Once, Twice, Three Times Bamboozled
by
Nobody

What unlikely thing do these businesses have in common:  Arthur Andersen
LLP, Bell Atlantic, Donaldson, Lufkin & Jenrette, Bank of America, Goldman
Sachs and Company, GTE, Hertz Corp., IBM, Mortgage Bankers Association of
America, Republic Industries, Southwestern Bell, and U.S. West?  The
answer is that they all want to solve the problem of homelessness, or, at
least, that's what you might gather from the fact that they're all
contributors to the National Alliance to End Homelessness, a
Washington-based advocacy group.
    	On the face of it, this might be perplexing.  Arthur Andersen is
a consulting firm notorious for helping local governments throw people off
welfare.  In Toronto, where they've got a contract, they've been accused
of employing a bureaucratic goon squad to deprive people of their benefits
for trumped up reasons like failure to provide documentation on what
happened to cars disposed of a decade earlier or failure to attend a
meeting deliberately scheduled for a distant, hard to get to location.

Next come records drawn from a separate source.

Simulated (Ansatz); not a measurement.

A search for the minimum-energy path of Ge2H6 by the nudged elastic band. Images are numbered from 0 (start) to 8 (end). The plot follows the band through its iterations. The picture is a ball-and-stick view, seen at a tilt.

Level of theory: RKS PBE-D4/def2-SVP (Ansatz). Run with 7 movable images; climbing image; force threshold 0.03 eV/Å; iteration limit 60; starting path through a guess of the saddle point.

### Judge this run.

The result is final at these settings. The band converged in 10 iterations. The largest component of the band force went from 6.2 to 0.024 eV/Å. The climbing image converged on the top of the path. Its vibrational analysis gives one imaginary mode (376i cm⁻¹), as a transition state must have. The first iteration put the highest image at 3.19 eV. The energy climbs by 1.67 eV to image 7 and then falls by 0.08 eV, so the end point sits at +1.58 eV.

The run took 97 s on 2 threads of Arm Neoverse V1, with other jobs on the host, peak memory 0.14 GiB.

People have been arrested protesting Andersen's policies which, a
group of thirty Canadian activists --  including members of Homes Not
Bombs, Toronto Action for Social Change and the Ontario Coalition Against
Poverty -- recently called, "cruel and heartless."
	Similarly, mortgage bankers and corporate behemoths are hardly
known for their compassion for the poor.  And Wall Street goes crazy any
time there's a chance Americans will be better able to afford housing by
earning a living wage (they call this "inflationary pressure").  So what
gives?  Why would these firms, more associated with causing the
problem, be contributing to a group seeking a solution?  The
answer is that the National Alliance to End Homelessness is to
ending homelessness what the Wise Use Movement and the Global Climate
Coalition are to protecting the environment.  They're corporate shills
(who've also roped in a few unions), trying to convince us that oppression
is compassion.  I call this, "The Third Wave Of The Bamboozlement Of The
Proletariat."  It's a stage of capitalism that Marx never catalogued.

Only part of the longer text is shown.